The unit comprises porous blocks of cement that serve as the structure of the reef. Siddharth, who has a Master certificate in scuba diving, explained how and why he created the design. “I have been diving for the past five years and when I was in Puducherry last year, a diving centre called Temple Adventures introduced me to artificial reefs. I have always been passionate about the environment so my sister and I began learning further about these underwater ecosystems,” began the Class 11 student.
“Natural reefs begin when small aquatic animals called polyps attach themselves to a rock on the seafloor and divide into thousands of clones. These organisms lend reefs their vibrant hues and help support millions of marine lives. When the ocean’s temperature rises, corals will evict polyps and lose all its colour, which is known as bleaching. Once bleached, the coral will die in less than 30 days,” he shared.
During previous diving trips, Siddharth has come across many such bleached reefs and decided to make a difference in Tamil Nadu by creating artificial ones to boost aquatic life. However, after a detailed study, he discovered that such reefs can’t be made using just any material. “We had to find something that coral polyps can latch on to and thrive, so we created blocks using a mix of dolomite (composed of calcium magnesium carbonate) and cement,” he said.

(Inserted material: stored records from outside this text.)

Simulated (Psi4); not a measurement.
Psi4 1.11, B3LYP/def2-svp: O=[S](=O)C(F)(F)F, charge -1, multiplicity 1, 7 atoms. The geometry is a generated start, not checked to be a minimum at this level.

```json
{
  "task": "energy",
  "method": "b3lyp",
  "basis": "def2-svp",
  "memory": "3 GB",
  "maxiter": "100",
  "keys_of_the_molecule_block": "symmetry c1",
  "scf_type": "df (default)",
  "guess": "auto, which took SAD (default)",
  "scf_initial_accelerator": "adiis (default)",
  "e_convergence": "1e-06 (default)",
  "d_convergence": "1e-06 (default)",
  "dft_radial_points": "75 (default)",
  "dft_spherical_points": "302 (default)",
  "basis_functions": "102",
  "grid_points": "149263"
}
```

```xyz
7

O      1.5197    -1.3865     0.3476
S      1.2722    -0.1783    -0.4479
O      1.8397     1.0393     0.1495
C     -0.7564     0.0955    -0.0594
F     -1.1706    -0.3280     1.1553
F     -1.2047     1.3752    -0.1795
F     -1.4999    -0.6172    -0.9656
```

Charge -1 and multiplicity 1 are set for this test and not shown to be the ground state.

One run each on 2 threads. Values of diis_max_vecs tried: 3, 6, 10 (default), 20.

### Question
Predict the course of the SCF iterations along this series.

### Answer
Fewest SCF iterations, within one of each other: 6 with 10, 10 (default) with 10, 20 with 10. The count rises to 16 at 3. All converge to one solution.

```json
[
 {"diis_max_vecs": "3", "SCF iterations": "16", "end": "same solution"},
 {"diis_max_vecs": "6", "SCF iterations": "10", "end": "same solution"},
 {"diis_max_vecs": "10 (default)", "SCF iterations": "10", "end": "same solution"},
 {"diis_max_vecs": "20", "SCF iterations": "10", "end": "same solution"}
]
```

The youngster learnt 3D printing during a 45-day workshop last year. “With that technique, we created a mould in which we poured the cement mixture and set it. The first few attempts were disastrous and my balcony-turned-workstation was a mess, but we finally managed to get it right.” What makes the design stand apart is that not only do the blocks have small grooves to help polyps attach easily but, “Every slab is like a building block to enable the reef to be expanded at any time,” he said.
The first of its kind reef was placed on the sea bed off Puducherry last year in October and the project is a hit because many aquatic species have made the model their home. Later this month, Siddharth will be visiting the site to place 200 more blocks that are bigger than the previous one and weigh around 14 kg each.